What are the four key areas for each system resource that you should try to collect?
Utilization
Saturation
Errors
Observability
What are some examples of other metrics?
Common examples include counts of cache hits or database locks. When in doubt, capture the data.
How are events defined?
We can define events as: discrete, infrequent occurrences that can provide crucial context for understanding what changed in your system’s behavior.
What are some examples of events?
Changes: Internal code releases, builds, and build failures
Alerts: Internally generated alerts or third-party notifications
Scaling events: Adding or subtracting hosts
What are the four characteristics of good data?
Well-understood: You should be able to quickly determine how each metric or event was captured and what it represents.
Granular: If you collect metrics too infrequently or average values over long windows of time, you may lose the ability to accurately reconstruct a system’s behavior.

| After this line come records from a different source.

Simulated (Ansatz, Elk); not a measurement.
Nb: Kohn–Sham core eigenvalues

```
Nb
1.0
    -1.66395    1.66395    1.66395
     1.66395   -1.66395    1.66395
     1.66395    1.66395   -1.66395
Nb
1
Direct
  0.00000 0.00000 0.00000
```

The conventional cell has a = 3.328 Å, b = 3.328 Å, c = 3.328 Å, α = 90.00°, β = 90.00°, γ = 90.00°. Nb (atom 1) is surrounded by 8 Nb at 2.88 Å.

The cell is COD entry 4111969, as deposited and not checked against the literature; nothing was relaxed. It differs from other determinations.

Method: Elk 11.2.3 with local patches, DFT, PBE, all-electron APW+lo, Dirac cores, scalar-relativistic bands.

Tagged by scope: Each of your hosts operates simultaneously in multiple scopes, and you may want to check on the aggregate health of any of these scopes, or their combinations.
Long-lived: If you discard data too soon, or if after a period of time your monitoring system aggregates your metrics to reduce storage costs, then you lose important information about what happened in the past.
What is a record?
In short, a record is a low-urgency alert that does not notify anyone automatically but is recorded in a monitoring system in case it becomes useful for later analysis or investigation.
What is a notification?
A notification is a moderate-urgency alert that notifies someone who can fix the problem in a non-interrupting way such as email or chat.
What is a page?
A page is an urgent alert that interrupts a recipient’s work, sleep, or personal time, whatever the hour.